EU Reiterates Call to Close Detention Centers in Tripoli


On Monday, the European Union reiterated its commitment to cooperate with the new Libyan authorities in order to find alternatives to notorious migrant detention centers in Tripoli. It called for the immediate closure of all centers.

In a statement, the EU said that no one should be returned to Libya after being rescued at sea, given that under international maritime law, rescued individuals should be disembarked at a place of safety.

This comes in response to international reports condemning the continued torture and sexual abuse being suffered by migrants, in these detention centers.

It added that they would welcome any action that would move in the direction of closing the notorious shelters “as long as it respects the rights of migrants and refugees.”

“According to International Maritime Law, people rescued at sea must be brought to a port of safety. Libya is not considered a safe port due to the absence of a chain of protection post disembarkation, arbitrary detention, and the widespread human rights violations against migrants in the country, documented by the UN,” said the International Organization for Migration (IOM) spokesperson, Safa Msehli.

“We seek to evacuate refugees and migrants from the detention centers, and enable them to find safety outside of Libya,” she added.

2021 is already breaking tragic records, as the Libyan Coast Guard has returned more than 13,000 people to Libya this year. This has already surpassed the number of people intercepted or rescued in 2020, hundreds of others have perished at sea.
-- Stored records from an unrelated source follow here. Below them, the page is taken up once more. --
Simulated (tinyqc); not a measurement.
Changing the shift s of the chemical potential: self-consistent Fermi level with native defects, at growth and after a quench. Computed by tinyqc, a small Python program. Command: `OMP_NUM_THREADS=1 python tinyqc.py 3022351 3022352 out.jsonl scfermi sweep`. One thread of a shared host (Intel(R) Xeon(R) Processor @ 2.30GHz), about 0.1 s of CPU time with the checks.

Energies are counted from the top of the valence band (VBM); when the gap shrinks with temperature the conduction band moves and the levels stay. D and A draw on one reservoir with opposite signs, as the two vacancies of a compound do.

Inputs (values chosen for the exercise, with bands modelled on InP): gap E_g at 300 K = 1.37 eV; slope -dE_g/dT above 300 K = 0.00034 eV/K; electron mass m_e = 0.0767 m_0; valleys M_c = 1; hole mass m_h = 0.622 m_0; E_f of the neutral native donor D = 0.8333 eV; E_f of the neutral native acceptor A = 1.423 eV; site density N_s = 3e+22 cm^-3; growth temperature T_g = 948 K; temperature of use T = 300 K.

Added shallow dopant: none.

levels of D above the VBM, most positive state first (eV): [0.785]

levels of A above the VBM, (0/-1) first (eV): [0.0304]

Migrants and refugees who are disembarked in Libya often find themselves in appalling conditions, and at risk of exposure to abuse and extortion. Others simply disappear, raising very real fears that they may have been abducted into human trafficking networks.

Notably, the IOM and UNHCR have also called for an end to arbitrary detention in Libya, through the establishment of a judicial review process, and advocated for alternatives to detention starting with the immediate release of the most vulnerable individuals.